This script compares timestamped transcripts to one another or a script, creates a folder for analysis results, cleans transcripts, outputs the cleaned files as .txt, locates longest contiguous sequences that match, creates a clip from the audio of each transcript’s .wav file for each match, and creates a .csv file that reports sequences and their location (in time and in number of tokens). The core algorithm compares two shows at a time, but the analysis example code shows how you can feed in a bigger collection of shows easily by using combinations from itertools (I've used 20 transcripts at a time, resulting in 20 choose 2 = 190 output files).
Hi! I'm Vanessa. 👋
This sequence matching code was written as part of my PhD thesis to help me find patterns in the transcripts of stand-up comedy shows. You can read more about my work here: Transferring my code onto GitHub is part of a project to make my research replicable and open source, so this is a learning curve! Any help and feedback would be much appreciated.
The code takes in .srt files, which are subtitle files that include timestamp information, and .wav files for audio. Because my PhD looks at structure in performance time I wanted to make sure I could capture timing information along with the content itself.
A folder for each comparison that contains: an audio clip for each show for each subsequence, copies of the cleaned transcripts as .txt files and a .csv file that provides information on each matched subsequence in each row, with match IDs, time data and buffer analysis (the buffer analysis is a little idiosyncratic to my research, looking at whether hesitations were more likely immediately before or after a matching sequence).
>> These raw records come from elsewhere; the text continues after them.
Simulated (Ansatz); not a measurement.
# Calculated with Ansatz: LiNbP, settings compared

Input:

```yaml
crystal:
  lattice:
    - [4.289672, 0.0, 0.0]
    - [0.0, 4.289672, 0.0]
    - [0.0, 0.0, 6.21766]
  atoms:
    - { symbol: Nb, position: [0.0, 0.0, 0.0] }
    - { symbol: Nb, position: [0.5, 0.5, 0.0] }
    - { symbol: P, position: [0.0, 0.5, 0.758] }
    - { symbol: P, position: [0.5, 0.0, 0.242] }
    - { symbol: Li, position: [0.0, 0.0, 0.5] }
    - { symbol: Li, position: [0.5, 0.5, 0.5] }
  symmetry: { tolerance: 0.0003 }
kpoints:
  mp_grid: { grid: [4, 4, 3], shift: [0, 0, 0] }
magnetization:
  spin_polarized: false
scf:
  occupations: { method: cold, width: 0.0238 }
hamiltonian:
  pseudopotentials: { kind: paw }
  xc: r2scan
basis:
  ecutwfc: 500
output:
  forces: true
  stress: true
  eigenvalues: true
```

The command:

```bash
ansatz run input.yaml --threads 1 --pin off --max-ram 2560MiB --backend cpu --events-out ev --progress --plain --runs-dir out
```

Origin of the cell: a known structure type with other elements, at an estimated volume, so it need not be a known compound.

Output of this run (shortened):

The files are first processed to remove punctuation and code certain words. The sequence is tested to see that it is long enough before the contiguous sequence search is run. Once a match is located, its information and information on its surroundings (referred to as a buffer in the code) are added to the summary .csv. Clips for each match are created from the audio (.wav) files that match each transcript.
A summary .csv files accompanies the clips as well as cleaned .txt files. It contains location information as well as light analysis the surroundings of the sequence and whether or not the match contains a disfluency (HES).
- analysis_example.py and transcript_seq_analysis is run in python3. A list of requirements can be found in requirements.txt
- To test an analysis and get a sense of its outputs, run the analysis_example.py script that runs on sample data
- If working with new data, create new perfID and show data in combo_extractMatches() and get_showID() in this file (NB: I aim to change these to input parameters but haven't got around to it yet!)
- Files and information needed to run code are: transcript/script/vowel list filenames, show audio filenames, data matchtype (Transcript / TranscriptScript) and performance ID
- File names are used to create folders and identify shows, so the naming convention is important:
For transcripts: "DataType_PerfID_Location_Note_DDMMMYYYY.txt", "Transcript_PN_Edinburgh_Extract_26Aug2018.txt"
For audio: "PerfID_Location_DDMMMYYYY_Source_Note.wav", e.g. "PN_Edinburgh_26Aug2018_Mic_Full.wav"
To run in terminal:
$ python3 analysis_example
If matching a large number of shows, it is easiest to run the combo_extractMatches function wth combinations:
from itertools import combinations
from transcript_seq_analysis import combo_extractMatches
shownum = 5 # number of shows
transcript_files = your_transcript_files # list of .srt filenames
audio_files = your_audio_files # .wav files the same order as transcript files
data_type = 'Transcript' # other option is 'TranscriptScript'
perfID = which_performer
for x,y in combinations(range(shownum), 2): #2 for pairs, 3 for triplets, etc
combo_extractMatches(transcript_files[x], transcript_files[y],
audio_files[x], audio_files[y], 'data_type', 'perfID')
If matching to transcripts to a script (the textual basis for a performance), no need to use combinations:
from transcript_seq_analysis import combo_extractMatches
shownum = 5 # number of shows
transcript_files = your_transcript_files
audio_files = your_audio_files # in the same order as transcript files
data_type = 'TranscriptScript' # other option is 'Transcript'
perfID = which_performer
x = 0
for x in range(shownum):
combo_extractMatches(transcript_files[x], "Script.txt",
audio_files[x], audio_files[x], dataType, perfID)
With thanks to Tom Deacon, Ken Deguernel and Tom Gurion for their help debugging the code and contributions.